#' (generalized) Block forecasting using Gaussian Processes
#'
#' \code{\link{block_gp}} uses multiple time series given as input to generate an
#' attractor reconstruction, and then applies Gaussian process regression to
#' approximate the dynamics and make forecasts. This method is the
#' generalized version of \code{\link{tde_gp}}, which constructs the block from
#' lags of a time series to pass into this function.
#'
#' The default parameters are set so that passing a vector as the only
#' argument will use that vector to predict itself one time step ahead. If a
#' matrix or data.frame is given as the only argument, the first column will be
#' predicted (one time step ahead), using the remaining columns as the
#' embedding. Rownames will be converted to numeric if possible to be used as
#' the time index, otherwise 1:NROW will be used instead. The default lib and
#' pred are to perform maximum likelihood estimation of the phi, v_e, and eta
#' parameters over the whole time series, and return just the forecast
#' statistics.
#'
#' If phi, v_e, and eta parameters are given, all combinations of their values
#' will be tried. If fit_params is also set to TRUE, these values will be the
#' initial values for subsequent optimization of likelihood.
#'
#' The basic model is:
#' \deqn{y = f(x) + \textnormal{noise}
#' }{y = f(x) + noise}
#' in which the function f(x) is modeled using a Gaussian process prior:
#' \deqn{f \sim \textnormal{GP}(0, C)
#' }{f ~ GP(0, C)}
#' with mean = 0,
#' and covariance function, C, which is given by the squared-exponential kernel:
#' \deqn{C_{ij} = eta * \exp(-phi^2 * ||x_i - x_j||^2)
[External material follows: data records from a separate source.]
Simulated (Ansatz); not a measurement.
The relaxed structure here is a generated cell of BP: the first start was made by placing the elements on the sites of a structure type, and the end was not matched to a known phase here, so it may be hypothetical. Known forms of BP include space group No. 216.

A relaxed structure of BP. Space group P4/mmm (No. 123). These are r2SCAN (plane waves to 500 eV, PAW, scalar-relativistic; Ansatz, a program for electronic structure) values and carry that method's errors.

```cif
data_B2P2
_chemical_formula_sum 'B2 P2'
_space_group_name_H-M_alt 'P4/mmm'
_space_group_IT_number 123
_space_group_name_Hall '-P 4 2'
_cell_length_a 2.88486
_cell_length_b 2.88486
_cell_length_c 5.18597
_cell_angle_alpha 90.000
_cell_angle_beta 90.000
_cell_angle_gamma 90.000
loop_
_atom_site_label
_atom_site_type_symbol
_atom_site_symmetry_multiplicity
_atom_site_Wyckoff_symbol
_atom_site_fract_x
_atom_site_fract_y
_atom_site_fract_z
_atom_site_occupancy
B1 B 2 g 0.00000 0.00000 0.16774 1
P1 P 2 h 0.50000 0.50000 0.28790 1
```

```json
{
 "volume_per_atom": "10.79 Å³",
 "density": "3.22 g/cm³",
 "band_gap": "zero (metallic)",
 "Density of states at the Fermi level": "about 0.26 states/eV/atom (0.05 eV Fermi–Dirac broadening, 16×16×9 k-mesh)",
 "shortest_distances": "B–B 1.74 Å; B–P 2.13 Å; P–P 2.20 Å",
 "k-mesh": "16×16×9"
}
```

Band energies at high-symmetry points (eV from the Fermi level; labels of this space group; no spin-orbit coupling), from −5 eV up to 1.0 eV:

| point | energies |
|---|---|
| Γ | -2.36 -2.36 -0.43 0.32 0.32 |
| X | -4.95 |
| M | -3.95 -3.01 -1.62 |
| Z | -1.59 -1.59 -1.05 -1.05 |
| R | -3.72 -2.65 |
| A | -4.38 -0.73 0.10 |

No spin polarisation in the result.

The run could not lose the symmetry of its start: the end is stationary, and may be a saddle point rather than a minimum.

#' }{C_{ij} = eta * exp(-phi^2 * ||x_i - x_j||^2)}
#'
#' y is a realization from process f with normally-distributed i.i.d. process
#' noise,
#' \deqn{noise \sim \mathcal(N)(0, v_e)
#' }{noise ~ N(0, v_e)}
#' such that the covariance of observations y_i and y_j is
#' \deqn{K_{ij} = C_{ij} + v_e * \delta_{ij}}
#' where \eqn{\delta_{ij}} is the kronecker delta (i.e. it is 1 if \eqn{i = j}
#' and 0 otherwise)
#'
#' From the model definition, the variance in y, after marginalizing over f, is
#' given by eta + v_e. Thus to simplify specification of priors for the
#' hyperparameters eta and v_e, the outputs y are normalized to zero mean and
#' unit variance prior to fitting. This allows us to set (0, 1) bounds on
#' eta and v_e which facilitates parameter estimation. We set Beta(2, 2)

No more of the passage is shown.